The April issue of D Magazine is a food lover‘s paradise. One feature included information on local ethnic markets. In an effort to help you decipher the guide, here is a run-down of some foods that were included in the feature. I’ll start with the Asian markets.
If you are a fan of the durian pear, please don’t take offense when I tell you that my research reveals that they may have a “nauseating smell.” In fact, the smell can be so bad many airlines have banned them. If you can get past the stink, however, the pears have a slightly sweet flesh with a rich, custardy texture. The fruits are from Malaysian trees and can weigh as much as ten pounds. Find fresh durians in the early summer months, or pick up some frozen, canned or dried durians, otherwise.
Golden flying fish roe
This type of roe is most widely known for its use in creating certain types of sushi. The eggs are small, ranging from 0.5 mm to 0.8 mm. It has a red-orange color, a mild smoky or salty taste, and a crunchy texture. Other types of roe exist, such as capelin roe (smaller than golden flying fish roe) and salmon roe (larger than golden flying fish roe).
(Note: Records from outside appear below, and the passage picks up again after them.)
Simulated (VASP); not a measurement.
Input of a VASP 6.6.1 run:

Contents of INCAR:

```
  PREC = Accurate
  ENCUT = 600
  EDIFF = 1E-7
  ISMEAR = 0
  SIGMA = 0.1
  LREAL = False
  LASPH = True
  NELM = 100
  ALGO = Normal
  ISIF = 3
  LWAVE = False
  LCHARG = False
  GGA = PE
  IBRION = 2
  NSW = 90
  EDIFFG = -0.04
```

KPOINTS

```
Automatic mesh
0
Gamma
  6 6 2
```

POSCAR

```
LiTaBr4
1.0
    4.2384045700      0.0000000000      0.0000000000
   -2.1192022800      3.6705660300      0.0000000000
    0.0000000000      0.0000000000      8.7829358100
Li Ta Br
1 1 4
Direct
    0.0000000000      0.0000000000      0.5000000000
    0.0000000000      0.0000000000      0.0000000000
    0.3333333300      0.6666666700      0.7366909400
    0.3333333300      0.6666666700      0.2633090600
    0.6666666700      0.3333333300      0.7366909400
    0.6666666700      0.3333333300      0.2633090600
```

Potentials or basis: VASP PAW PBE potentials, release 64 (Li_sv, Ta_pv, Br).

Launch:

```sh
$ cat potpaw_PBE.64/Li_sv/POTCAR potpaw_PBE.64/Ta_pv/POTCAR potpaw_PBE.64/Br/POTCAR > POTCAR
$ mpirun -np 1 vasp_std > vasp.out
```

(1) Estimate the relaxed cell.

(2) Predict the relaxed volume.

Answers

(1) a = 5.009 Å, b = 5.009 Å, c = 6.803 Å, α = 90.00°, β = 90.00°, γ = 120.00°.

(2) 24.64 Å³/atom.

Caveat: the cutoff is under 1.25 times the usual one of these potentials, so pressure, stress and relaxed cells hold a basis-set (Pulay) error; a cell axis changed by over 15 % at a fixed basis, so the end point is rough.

Mostly grown in Japan, there are over 100 varieties of Asian pears. The pears are amazingly juicy and are in season in late summer through early fall. They can range from huge and golden brown to tiny and yellow-green. Unlike the European varieties of pears you might be used to, Asian pears are generally quite firm and crunchy. The most common variety found in the United States is the Twentieth Century, which is large, round and green to yellow in color.
Mochi ice cream
A popular Asian-American dessert, mochi ice cream is a small, round dessert ball consisting of a soft, pounded sticky rice cake on the outside and an ice cream filling on the inside. Mochi is a sweet, short-grained rice with a high starch content, and it makes up the rice cake surrounding the ice cream. While many flavors exist, some of the more popular are green tea (matcha), vanilla, chocolate, strawberry and red bean (azuki). The dessert was actually created in Los Angeles and first took off in Hawaii.
Portuguese egg tart
Also referred to as pastel de nata, these egg tarts are popular in China and other areas of Asia, but originated in Portugal, as the name suggests. At its most basic, the egg tart consists of an outer pastry crust that is filled with egg custard and baked. The tart is generally judged by the puffiness of the pastry shell and the smoothness of the egg custard. The preparation may vary, but the custard often includes eggs, evaporated milk, sugar, and vanilla.
Taiwanese pineapple cake
Taking over mooncakes as the king of edible food gifts from Taiwan, a Taiwanese pineapple cake is pretty much just as it sounds. Most variations involve a cake, shortcake-like or otherwise, surrounding a pineapple paste, traditionally made from fresh pineapples. Over time, the pineapple filling became a mixture of pineapple and winter melon, but there are certain ratios that must be met so that a sufficient amount of pineapple is included in the cake’s filling.
Red bean buns
These are sweet buns filled with red bean paste. The red bean paste is prepared by boiling and mashing azuki beans and then sweetening the paste with sugar or honey. The husk of the beans may be removed by sieving before sweetening, to get a smoother and more homogeneous paste. The red bean paste may take on different names or types, depending on its consistency. In a good red bean bun, the dough is soft, chewy, and light; and the filling is sweet, smooth, and rich.
Not just a fun-sounding name, furikake is a condiment usually containing toasted seaweed, sesame seeds, ground dried fish, and salt. That said, many variations exist, and it might include other ingredients such as kimchi, miso, and shiso. (We’ll have to save those for another post.) Traditionally sprinkled on top of hot rice, furikake is now used as a seasoning on all types of food.